Page 1 of 1

NSCA leaking stale processes for user 'nagios'

Posted: Wed Aug 10, 2016 2:40 pm
by eclypse
The NSCA addon in our Nagios XI instance is leaking stale processes, like the one below:

Code: Select all

nagios    3461 12679  0 Aug05 ?        00:00:00 nsca -c /usr/local/nagios/etc/nsca.cfg --inetd 

Code: Select all

# ps -ef | grep nsca | wc -l 
160 
As described in this old unresolved Debian bug report below, running a 'strace' on the process ID causes the process to terminate.

https://bugs.debian.org/cgi-bin/bugrepo ... bug=631447

Is this a known issue? Is there a newer nsca binary/configuration that resolves this?
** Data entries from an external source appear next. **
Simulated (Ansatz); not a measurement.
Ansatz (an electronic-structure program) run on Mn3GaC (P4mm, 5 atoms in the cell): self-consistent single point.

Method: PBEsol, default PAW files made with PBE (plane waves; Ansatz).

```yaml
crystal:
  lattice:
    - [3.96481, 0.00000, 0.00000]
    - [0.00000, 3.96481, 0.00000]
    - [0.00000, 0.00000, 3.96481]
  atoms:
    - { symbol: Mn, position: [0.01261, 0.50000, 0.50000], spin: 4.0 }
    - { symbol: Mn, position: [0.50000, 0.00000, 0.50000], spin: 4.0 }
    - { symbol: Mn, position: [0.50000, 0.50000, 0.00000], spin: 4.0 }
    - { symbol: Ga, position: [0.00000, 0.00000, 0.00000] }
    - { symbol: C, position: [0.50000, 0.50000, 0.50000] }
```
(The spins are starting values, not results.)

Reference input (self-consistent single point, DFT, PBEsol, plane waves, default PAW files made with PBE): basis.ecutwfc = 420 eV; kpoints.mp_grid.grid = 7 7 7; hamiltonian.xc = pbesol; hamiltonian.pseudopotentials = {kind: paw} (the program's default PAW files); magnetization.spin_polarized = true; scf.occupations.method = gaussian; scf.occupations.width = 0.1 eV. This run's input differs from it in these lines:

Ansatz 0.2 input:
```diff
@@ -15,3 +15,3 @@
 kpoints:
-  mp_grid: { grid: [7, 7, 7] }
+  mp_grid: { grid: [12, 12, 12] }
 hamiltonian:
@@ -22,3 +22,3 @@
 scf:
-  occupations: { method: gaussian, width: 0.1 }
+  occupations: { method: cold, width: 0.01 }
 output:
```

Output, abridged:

Here is my xinetd nsca config file (/etc/xinetd.d/nsca):

Code: Select all

# default: on
# description: NSCA (Nagios Service Check Acceptor)
service nsca
{
        flags           = REUSE
        socket_type     = stream        
        wait            = no
        user            = nagios
        group           = nagios
        server          = /usr/local/nagios/bin/nsca
        server_args     = -c /usr/local/nagios/etc/nsca.cfg --inetd
        log_on_failure  += USERID
        disable         = no
        #only_from      = 127.0.0.1
        instances       = UNLIMITED
        per_source      = UNLIMITED
        cps             = 5000 0 
}
Here are the important bits from /usr/local/nagios/etc/nsca.cfg:

Code: Select all

pid_file=/var/run/nsca.pid
server_port=5667
nsca_user=nagios
nsca_group=nagios
debug=0
command_file=/usr/local/nagios/var/rw/nagios.cmd
alternate_dump_file=/usr/local/nagios/var/rw/nsca.dump
aggregate_writes=0
append_to_file=0
max_packet_age=30
password=myfakepassword
decryption_method=1

Re: NSCA leaking stale processes for user 'nagios'

Posted: Wed Aug 10, 2016 5:04 pm
by ssax
The latest version stable 2.9.1, you can check your send_nsca version with this:

Code: Select all

/usr/local/nagios/libexec/send_nsca -V
You should be able to compile a new send_nsca from here: (it's version 2.9.2-RC1)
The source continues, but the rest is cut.